With so much literature on how to break through in publishing and get your book out there, it’s a miracle that still only 1% of all the people who send their manuscripts out to agents and publishers get published the traditional way.
Surely, living in the age of information and easy access, having lists after lists on how to write any kind of book, how to pitch any kind of book, how to submit a manuscript, who to submit it to etc, today’s writer should be savvier about it all.
And some writers indeed are savvier. Some manuscripts I receive for assessment have clearly been edited with a particular editor’s list in mind. For instance, Imogen Cooper’s, from Chicken House. A children’s writer has gone to the extent of “stalking” Imogen Cooper’s list and reading most of it, making endless notes and revising her manuscript “accordingly”. (Shame, I’d say, because, in the process, she cut out a lot of bad language that otherwise would have fitted naturally in the context).
When I write my assessment reports, I am sometimes tempted to add, “this wouldn’t pass with any careful editor”, or “an editor will pick on this and ask you to remove it” or even “your book might get rejected because of x or y.” Unless it’s legal stuff, like, say, age-related inappropriateness in children’s books, I try to refrain myself from saying such enormities.
Because ultimately, the quest is to enhance the reading experience a book offers, not to secure a publishing deal. A publishing deal will naturally follow, if the reading experience is there.
One of my clients has received feedback from an editor saying that she has written “one of the most enjoyable police procedurals read in years.” A few days ago, I have also found out that she has been taken on by one of the most reputable literary agents in the UK, so I am over the moon for her. A mother, a woman going to work every day, “Sorry I’m late with my manuscript, kids have been ill, I’ve increased my work hours.” I thought, “how refreshing to find a complete ‘industry-innocent’ write so incredibly compelling.” I found out recently that she has attended a writing course, so I’m back to square one: do people who have a higher awareness of how the industry works and what the industry wants write genuinely better or simply stand a better chance at getting published?

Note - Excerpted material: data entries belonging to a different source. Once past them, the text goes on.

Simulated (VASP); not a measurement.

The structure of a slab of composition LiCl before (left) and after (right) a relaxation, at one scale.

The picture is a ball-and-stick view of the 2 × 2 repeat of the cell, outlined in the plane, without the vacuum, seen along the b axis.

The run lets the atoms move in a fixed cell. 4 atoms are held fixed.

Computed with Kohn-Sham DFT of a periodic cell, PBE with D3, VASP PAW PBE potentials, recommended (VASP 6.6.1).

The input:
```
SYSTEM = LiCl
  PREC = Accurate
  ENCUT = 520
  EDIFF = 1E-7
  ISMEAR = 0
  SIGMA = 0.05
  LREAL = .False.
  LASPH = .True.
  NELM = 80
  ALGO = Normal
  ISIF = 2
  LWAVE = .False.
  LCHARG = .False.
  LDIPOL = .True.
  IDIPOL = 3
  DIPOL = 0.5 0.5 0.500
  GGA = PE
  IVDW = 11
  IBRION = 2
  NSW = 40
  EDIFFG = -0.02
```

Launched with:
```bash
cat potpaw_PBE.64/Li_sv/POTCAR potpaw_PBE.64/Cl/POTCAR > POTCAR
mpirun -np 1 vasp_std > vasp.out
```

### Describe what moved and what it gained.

I hope the answer will lie in my next assignment: a sublime historical novel from a writer who has no frequent access to the internet, doesn’t know the name of any agent and, when asked what he thought about MacMillan New Writing’s historical fiction list as an option, he confessed he has heard of MacMillan. At the same time, I have yet to see a novel that received more research and more thought than this one. This is my hope that I have found a writer who enjoys reading a book without checking the publisher’s statement first.
Opinions always welcome.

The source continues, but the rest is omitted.